As a filmmaker, Tim Burton is truly a strange creature. On one hand, he is unquestionably a director in the auteur tradition, shepherding projects that reflect his personal obsessions with misunderstood characters, classic horror and American suburbia (see: Edward Scissorhands, Ed Wood, Dark Shadows, Beetlejuice and Sleepy Hollow). On the other hand he’s also a blockbuster director-for-hire, willing to put his visual stamp on screenplays of varying quality (Alice in Wonderland, Charlie and the Chocolate Factory, Planet of the Apes).
When he’s on fire, Burton is capable of crafting unforgettable movies that will send chills down your spine; but when he misfires, it results in a soulless celluloid stillbirth covered with his kooky glitter. And over the last ten years, there’s been a lot of wasted glitter. You could even argue that he’s not made a great film this century! But with this new animated feature, will Burton finally break his duck?

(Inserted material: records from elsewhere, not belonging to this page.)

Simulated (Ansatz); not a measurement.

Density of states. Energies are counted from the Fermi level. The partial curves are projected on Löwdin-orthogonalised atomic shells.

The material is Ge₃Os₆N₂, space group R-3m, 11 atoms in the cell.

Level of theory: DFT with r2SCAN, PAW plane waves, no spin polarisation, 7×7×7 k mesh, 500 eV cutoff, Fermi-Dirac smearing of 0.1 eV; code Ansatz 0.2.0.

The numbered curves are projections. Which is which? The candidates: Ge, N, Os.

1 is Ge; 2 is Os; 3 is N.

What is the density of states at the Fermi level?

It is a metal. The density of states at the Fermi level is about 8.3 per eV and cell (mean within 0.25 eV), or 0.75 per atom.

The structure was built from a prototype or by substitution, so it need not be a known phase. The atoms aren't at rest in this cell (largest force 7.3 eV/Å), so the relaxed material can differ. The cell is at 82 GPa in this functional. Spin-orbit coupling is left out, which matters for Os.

You know what? It very well could.
Adapted from his 1984 live-action short of the same name, Frankenweenie feels out of place with Burton’s recent works, occasionally striking a similar tone to Edward Scissorhands (and that’s not a bad thing at all).
Young Victor Frankenstein (no relation) is a budding film-maker living in a suburban town. A shy boy, Victor has few friends beside his dog Sparky, which makes it all the much harder for him when the beloved pooch is killed in an accident. Grief-stricken and inconsolable, Victor is inspired by his science teacher to harness the power of lightning to bring Sparky back from the dead. Borrowing his mother’s kitchen appliances and employing a couple of kites, he’s able to turn his suburban attic into a makeshift laboratory and revive his best friend against the wishes of God.
Burton packs in a load of references to early horror films from Dracula to Gamera (Burton-regular Christopher Lee appears in the form of archive footage from Horror of Dracula on the TV). Even Victor’s classmates all look like students from Transylvania High. Considering the film’s target audience is probably around 12 years old, its reference to old films and use of black-and-white is something that’s incredibly bold. It’s almost like we’re back in the 80s, when family films weren’t afraid of being a bit frightening and dealing with heavy issues like isolation and death.
The voice casting sees Burton reunite with many actors with whom he hasn’t collaborated since the 80s and 90s. We’ve got Catherine O’Hara and Winona Ryder from Beetlejuice as Victor’s mother and classmate; Martin Landau from Ed Wood as his science teacher; and Martin Short (from Mars Attacks) in a number of roles including the town’s corpulent mayor. One notable omission from the cast, as I’m sure you’ve noticed, is Johnny Depp. We went into our Burton/Depp theory with last week’s Dark Shadows review (which you can see here), so we won’t go into any detail here. Let us just say that there’s definitely a direct correlation between the quality of Burton’s films and the amount of Johnny Depp and Helena Bonham Carter featured therein.
There isn’t much in Burton’s original short that hasn’t made its way into this full-length version, down to the framing of individual shots; which explains why this film feels like a throwback (in a good way). The director is working in a world intimately familiar to him and it shows: the broad camp he brought to Dark Shadows is gone, as is the icy-cold detachment of Sweeney Todd. In their place, there’s the warmth that defines the finest of his films. According to rottentomatoes, this is his most critically praised directorial effort since Ed Wood and we can only echo their sentiments. Frankenweenie sees Tim Burton back at his best – let’s just hope he can keep it up.